Farrah Abraham opens up about 16 and Pregnant star Valerie Fairman's death
Farrah Abraham is opening up about fellow MTV reality star Valerie Fairman's death. Fairman was found unresponsive after an apparent drug overdose in a friend's bathroom in Coatesville, Pennsylvania, on Wednesday. The two mothers both starred on the inaugural season of 16 and Pregnant.
When TMZ asked Farrah if she thought there was a connection between Fairman's reality TV fame and her struggle with drug addiction, which led to her death, Abraham said, "I think that played a part. From jail to drug addiction... I really wish that she was just supported in a better way."
Fairman was 23 years old at the time of her death. She was 15 when she starred on 16 and Pregnant.
"I was very devastated, because, you know, I think of — she has a 7-year-old child who now has a huge loss, just like my daughter has a loss of her father, and we lost him around Christmastime as well," Abraham said.
The father of Abraham's daughter, Sophia, died in a car crash while Abraham was still pregnant on Dec. 28, 2008. Fairman's daughter, Nevaeh, is the same age as Sophia.
"I think whoever is surrounding Nevaeh, who is her daughter, I hope that they truthfully help her through bereavement, the loss of her mother, you know, any drug or addiction problems in her future," Abraham said. "She needs to be surrounded by positive, awesome people, and it's sad that her mother wasn’t supported in that way."
Fairman had struggled with drug addiction for some time and had reportedly gone to rehab. She had also had her fair share of trouble with the law, including previous arrests for assaulting her mother and for prostitution. Just last week, she was arrested for resisting arrest and making a false identification to law enforcement.
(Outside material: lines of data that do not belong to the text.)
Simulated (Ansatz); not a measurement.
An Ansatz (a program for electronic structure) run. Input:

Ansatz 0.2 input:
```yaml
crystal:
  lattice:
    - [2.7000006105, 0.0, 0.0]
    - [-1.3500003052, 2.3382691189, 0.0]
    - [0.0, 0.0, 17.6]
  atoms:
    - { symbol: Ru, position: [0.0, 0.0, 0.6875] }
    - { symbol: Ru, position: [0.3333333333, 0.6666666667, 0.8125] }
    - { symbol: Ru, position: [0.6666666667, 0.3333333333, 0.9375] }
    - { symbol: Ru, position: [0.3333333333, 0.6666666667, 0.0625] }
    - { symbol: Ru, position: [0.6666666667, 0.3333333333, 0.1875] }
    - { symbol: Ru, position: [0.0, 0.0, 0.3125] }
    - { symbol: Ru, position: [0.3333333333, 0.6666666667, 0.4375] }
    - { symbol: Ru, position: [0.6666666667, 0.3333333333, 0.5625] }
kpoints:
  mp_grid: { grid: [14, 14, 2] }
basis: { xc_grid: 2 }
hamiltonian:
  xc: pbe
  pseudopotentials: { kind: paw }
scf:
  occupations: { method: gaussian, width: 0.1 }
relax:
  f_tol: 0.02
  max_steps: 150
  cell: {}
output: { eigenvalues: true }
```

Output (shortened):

Abraham also told TMZ her thoughts on 16 and Pregnant, saying, "I have to say this: There is a lot of women, who they have still had in production, who carried on 16 and Pregnant after us. I honestly feel like it's not a positive thing.
"It's not really done in a positive, effective way that we all started doing," Abraham continued." That's just the honest-to-God truth, and it's really hurtful to me to see what I am seeing, and women do not need to be pregnant to get on television."